[mpich-discuss] mpdboot error: failed to handshake with mpd on 192.168.1.248; recvd output={}
Rajeev Thakur
thakur at mcs.anl.gov
Tue Jan 12 10:08:19 CST 2010
Can you try using the Hydra process manager instead. It should have been built by default.

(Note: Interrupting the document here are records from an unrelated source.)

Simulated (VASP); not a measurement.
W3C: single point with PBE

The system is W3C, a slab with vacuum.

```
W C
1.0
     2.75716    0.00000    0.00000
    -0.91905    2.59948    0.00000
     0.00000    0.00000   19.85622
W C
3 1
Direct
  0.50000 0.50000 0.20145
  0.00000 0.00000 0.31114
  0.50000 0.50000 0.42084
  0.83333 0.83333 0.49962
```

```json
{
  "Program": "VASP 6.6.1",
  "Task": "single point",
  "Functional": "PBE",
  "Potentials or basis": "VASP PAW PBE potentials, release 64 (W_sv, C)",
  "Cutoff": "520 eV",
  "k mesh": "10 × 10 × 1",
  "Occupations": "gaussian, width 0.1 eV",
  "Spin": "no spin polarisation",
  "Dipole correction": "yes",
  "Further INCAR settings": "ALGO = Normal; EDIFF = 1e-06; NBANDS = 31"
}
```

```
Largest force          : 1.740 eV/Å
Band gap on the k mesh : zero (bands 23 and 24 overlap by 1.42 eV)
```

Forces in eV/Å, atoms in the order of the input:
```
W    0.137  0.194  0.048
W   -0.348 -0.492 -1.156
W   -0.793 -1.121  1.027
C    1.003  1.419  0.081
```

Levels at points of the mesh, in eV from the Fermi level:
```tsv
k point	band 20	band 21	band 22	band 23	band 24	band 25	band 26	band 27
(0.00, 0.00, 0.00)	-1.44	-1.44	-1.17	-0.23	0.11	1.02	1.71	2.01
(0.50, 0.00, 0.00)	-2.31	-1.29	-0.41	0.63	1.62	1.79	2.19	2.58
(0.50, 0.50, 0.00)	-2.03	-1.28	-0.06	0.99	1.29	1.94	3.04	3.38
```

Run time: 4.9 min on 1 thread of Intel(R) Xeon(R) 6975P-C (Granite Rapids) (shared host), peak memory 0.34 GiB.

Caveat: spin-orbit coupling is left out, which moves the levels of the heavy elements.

http://wiki.mcs.anl.gov/mpich2/index.php/Using_the_Hydra_Process_Manager
Rajeev
> -----Original Message-----
> From: mpich-discuss-bounces at mcs.anl.gov
> [mailto:mpich-discuss-bounces at mcs.anl.gov] On Behalf Of Zengming Zhang
> Sent: Friday, January 08, 2010 3:27 AM
> To: mpich2 mailling list
> Subject: [mpich-discuss] mpdboot error: failed to handshake
> with mpd on 192.168.1.248; recvd output={}
>
> Hi all:
>
> Happy New Year!
>
> I am a truly new guy to mpich2 software, and I have a
> question which almost put me crazy when installing mpich2
> 1.2.1, just see the following
> contents:
>
> QUESTION:
> --------------------------------------------------------------
> ---------
> I have installed mpich2 software from source code with the version of
> 1.2.1 on my Ubuntu 8.10 desktop system. I got no error in
> building and installing process, but when I use mpdboot
> command to start two nodes which configured in mpd.hosts
> file, I got the error like this:
>
> zzm at zzm-desktop:~$ mpdboot -n 2 -f mpd.hosts
> mpdboot_zzm-desktop (handle_mpd_output 407): failed to
> handshake with mpd on 192.168.1.248; recvd output={}
>
> There is a more detailed command output here:
> zzm at zzm-desktop:~$ mpdboot -n 2 -f mpd.hosts --chkup -v -d
> debug: starting
> checking 192.168.1.248
> there are 2 hosts up (counting local)
> running mpdallexit on zzm-desktop
> LAUNCHED mpd on zzm-desktop via
> debug: launch cmd= /home/zzm/bin/mpich2/bin/mpd.py --ncpus=1 -e -d
> debug: mpd on zzm-desktop on port 43220
> RUNNING: mpd on zzm-desktop
> debug: info for running mpd: {'ncpus': 1, 'list_port': 43220,
> 'entry_port': '', 'host': 'zzm-desktop', 'entry_host': '',
> 'ifhn': ''} LAUNCHED mpd on 192.168.1.248 via zzm-desktop
> debug: launch cmd= ssh -x -n -q 192.168.1.248
> '/home/zzm/bin/mpich2/bin/mpd.py -h zzm-desktop -p 43220
> --ncpus=1 -e -d'
> debug: mpd on 192.168.1.248 on port 49130
> mpdboot_zzm-desktop (handle_mpd_output 407): failed to
> handshake with mpd on 192.168.1.248; recvd output={}
>
> Note that:there are 2 hosts up (counting local) I think this
> means that both the two computers could be access, am I right?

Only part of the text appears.